As soon as I got underway today my wind transducer stopped working. That instrument tells me what the wind speed and direction is. There is no number or needle to guide me anymore. Gosh I loved that thing. As you know before leaving Fiji I went up the mast like 30 times to fix it. Now it’s gone. I feel like jibing is gonna be hard without it, but I can’t let it matter because I won’t be able to use it in the race anyway. I might as well start ripping these instrument bandaids off now. One at a time. Slowly. Slowly. Ouch.
Port Mary is a cool place. The village we were anchored in front of is a mix of Polynesian and Melanesian people. Every single one of them is gorgeous- chocolate milk skin, golden sun hair. And they are reproducing on this island at the same rate as insects. An old man said to me, “There are too many kids. Some people are having up to seven or eight of them.”
At any given moment there would be hundreds of kids splashing in the water around Juniper. Teenage kids, five year old kids, brother cousin kids, kids on sinking canoes, kids on flamingo rafts, kids without any floatation device at all, kids hanging onto the Junie like a tail, kids climbing the the anchor chain, kids invading the dinghy, kids banging their boats into my hull like drumsticks. There were so many that I feared some sort of mutiny.
And all day long I’d hear “hello, hello, hello.” “What’s your name?” “I want chocolate.” I want chocolate too kid, where’s the damn Easter bunny when you need him? Sometimes I’d just be lounging in my cabin wearing only underwear and I’d look up and there’d be a kid standing straight up on their canoe, hanging onto my stern pulpit, and peep Tomming their way into my boat. I’d chew them out and they’d scamper. Oh and they loved to watch all of us take cockpit showers.
I talked to Holly who has been in the Solomon’s for a month longer than me. She said it’s like this everywhere here. She said she has to board up her companionway even when she’s inside to keep the eyes out. Heavens me!
You could get lost among the village on the leeward side of Santa Ana. It’s all sand and flowers and fruit trees and people and huts. There are a few basic stores with razors and oil and chocolate. A little girl is stacking coconut shells. A teenager is walking around wearing low riding pants, a Chicago Bulls jersey, and a red doo-rag, that’s some American style right there. The men in the village are carving wood crafts or building houses. And there is always a woman somewhere washing herself or her kids. I buy a coconut for .8 cents from a house that’s painted Barbie pink and watch two dudes play chess. I love chess. They lost one of their knights so they stole a purple my-little-pony-looking thing off a youngin’ and now it sits there sparkling on their board. We can’t stop laughing over it.

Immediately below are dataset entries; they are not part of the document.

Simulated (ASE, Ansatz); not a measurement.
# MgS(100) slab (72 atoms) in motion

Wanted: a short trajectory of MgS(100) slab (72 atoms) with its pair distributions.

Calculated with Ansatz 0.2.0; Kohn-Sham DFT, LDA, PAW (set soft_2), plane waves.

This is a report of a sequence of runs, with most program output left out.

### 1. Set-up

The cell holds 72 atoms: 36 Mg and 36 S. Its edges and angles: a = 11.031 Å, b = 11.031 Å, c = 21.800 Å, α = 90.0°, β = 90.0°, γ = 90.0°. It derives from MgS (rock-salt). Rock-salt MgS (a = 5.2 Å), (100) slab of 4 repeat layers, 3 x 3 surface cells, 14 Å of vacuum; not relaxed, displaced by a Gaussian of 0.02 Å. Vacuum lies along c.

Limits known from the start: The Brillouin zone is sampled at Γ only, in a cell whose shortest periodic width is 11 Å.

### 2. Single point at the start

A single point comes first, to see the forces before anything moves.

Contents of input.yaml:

There is a crocodile that lives in the lake nearby and last year it ate a 9-year-old boy that was fishing on the lake’s edges. Crocodiles stalk your behavior, so we have been told not to swim off the back of our boats. If we make it a routine the crocs will get us. I can’t even fathom a death like that. Just fishing or swimming and poof into the mouth of a predator.
I walk through a path in the forest to the windward side of the island. It takes an hour. There is a village there. It’s pure Melanesian and the kids all have curly blond hair too. I like this side the most. The wind blowing through it, the roar of the ocean, the softness of the sand, the song about mangoes the kids are singing, and the Spirit House.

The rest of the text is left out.